How Hillary Lost: It was she that got off message down the stretch, not Donald!!
While it is early in poll and voting analyses to draw any final conclusions, one overlooks the importance of staying on message down the home stretch at their own peril. This obviously includes making the right priorities in determining how the short time allotted to candidates in campaign rallies (and the television coverage of those speeches) is spent–in short, which messages should be stressed. I would argue that Hillary contributed mightily to her own demise based on some of the data that has been revealed even this early, as well as my own observations–made now and in the past.
Sure, FBI Director Comey’s meddling in the election where and when he shouldn’t have no doubt played a big part in the outcome, as did latent racism among the large cohort of white, low educated, men and women. (More on the latter gender-group’s voting patterns in a moment). Those were known going into the final ten or so days, and despite those influences, a solid victory was still in reach by Hillary, only she ignored the obvious need to deal with economic messages. The kind of messages that answered Trump’s constant tying Hillary’s support for free-trade agreements to both the actual loss of jobs as well as fear of losing them. This left an imbalance in messaging on the topic that Trump gladly took advantage of. Simple put, she didn’t pay the required attention to the well established truism: “It’s the economy stupid!” Instead she spent way too much of her available message-giving time preaching gender-specific messages to the choir, as it were, to no practical avail that I can discern. Indeed, exit polling seems to show that her support from white women went down in the final weeks as white women actually voted more for Trump than Hillary, garnering 53 percent of their vote.
Long ago I wrote of the need for Hillary to develop a coherent policy to meet the needs of those most negatively affected by the trade agreements, and to hammer that message home to the voters on the campaign trail. She didn’t. Instead, they were treated to the oft heard recitations of Hillary’s fights for women through the years, her glass ceiling metaphor, or working up the many female rally attendees to join in on “go girl” and “I’m with her” chants. Meanwhile, the voters most affected by the loss of jobs issue listened to Trump speaking to them, staying on message (at least during the final days leading up to the election) and more of them (and their wives who were also affected by the same economic problems) voted for Trump than the Democrats had expected. This happened all along the rust belt and it turned states supposedly in her column into losses, and that, more than any other single factor, is what cost her the election. Added to her problems in the rust belt was her decision to visit Arizona late while ignoring Wisconsin and Michigan, no doubt considering them solid Democratic states–a conclusion that in Wisconsin, at least, ignored the failure of Democrats in the recall election against anti-union Governor Walker. Perhaps she relied on data provided by the unions there–whose judgment must be treated with caution because of their misses on the same recall election. One also wonders at how effectively she used Bernie Sanders in the rust belt states late in the campaigning.

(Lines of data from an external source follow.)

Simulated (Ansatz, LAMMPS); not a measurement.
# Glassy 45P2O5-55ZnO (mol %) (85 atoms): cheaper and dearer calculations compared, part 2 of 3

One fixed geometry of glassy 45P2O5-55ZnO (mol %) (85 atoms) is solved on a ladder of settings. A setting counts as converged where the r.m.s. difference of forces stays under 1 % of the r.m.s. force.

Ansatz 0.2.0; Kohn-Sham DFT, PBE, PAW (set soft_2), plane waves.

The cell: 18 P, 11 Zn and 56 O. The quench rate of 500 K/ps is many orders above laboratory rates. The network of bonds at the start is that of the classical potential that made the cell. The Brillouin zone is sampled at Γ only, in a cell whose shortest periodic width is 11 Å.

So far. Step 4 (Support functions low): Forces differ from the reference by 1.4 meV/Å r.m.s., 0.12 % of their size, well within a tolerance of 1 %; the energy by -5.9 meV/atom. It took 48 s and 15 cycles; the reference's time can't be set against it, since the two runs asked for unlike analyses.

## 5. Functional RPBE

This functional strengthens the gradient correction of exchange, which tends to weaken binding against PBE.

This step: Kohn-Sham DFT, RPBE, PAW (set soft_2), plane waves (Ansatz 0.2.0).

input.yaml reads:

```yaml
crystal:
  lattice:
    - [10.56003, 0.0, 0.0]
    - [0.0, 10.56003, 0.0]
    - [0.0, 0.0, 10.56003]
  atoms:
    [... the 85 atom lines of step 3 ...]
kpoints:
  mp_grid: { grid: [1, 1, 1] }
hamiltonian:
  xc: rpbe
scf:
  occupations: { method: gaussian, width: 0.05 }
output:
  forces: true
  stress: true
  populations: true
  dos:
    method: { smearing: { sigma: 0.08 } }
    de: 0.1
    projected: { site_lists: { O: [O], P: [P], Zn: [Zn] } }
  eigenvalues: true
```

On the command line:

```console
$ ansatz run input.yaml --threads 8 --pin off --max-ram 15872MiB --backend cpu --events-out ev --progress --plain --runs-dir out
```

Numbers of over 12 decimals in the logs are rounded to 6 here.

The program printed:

As for latent racism and sexism, yes they obviously exist, and surely played a part in the outcome, but in a sentence that you are likely to hear repeated many times in the coming days, the same “racist electorate” that voted in Trump also elected Barack Obama as their President, and then re-elected him four years later. That racism wasn’t the deciding factor in explaining Hillary’s downfall, it was her ineffective, and under-emphasized economic/jobs message, to rebuff Trump’s loud attacks on her trade policies, blaming her for the worker’s problems. It seems that she didn’t learn a lesson from Bernie’s (and Donald’s in the Republican primaries) success with his economics message against her and didn’t pay enough attention to poll after poll that indicated jobs and the economy were number one on the list of concerns for the voters. Donald got it and, surprisingly stayed on message at the end. Hillary didn’t.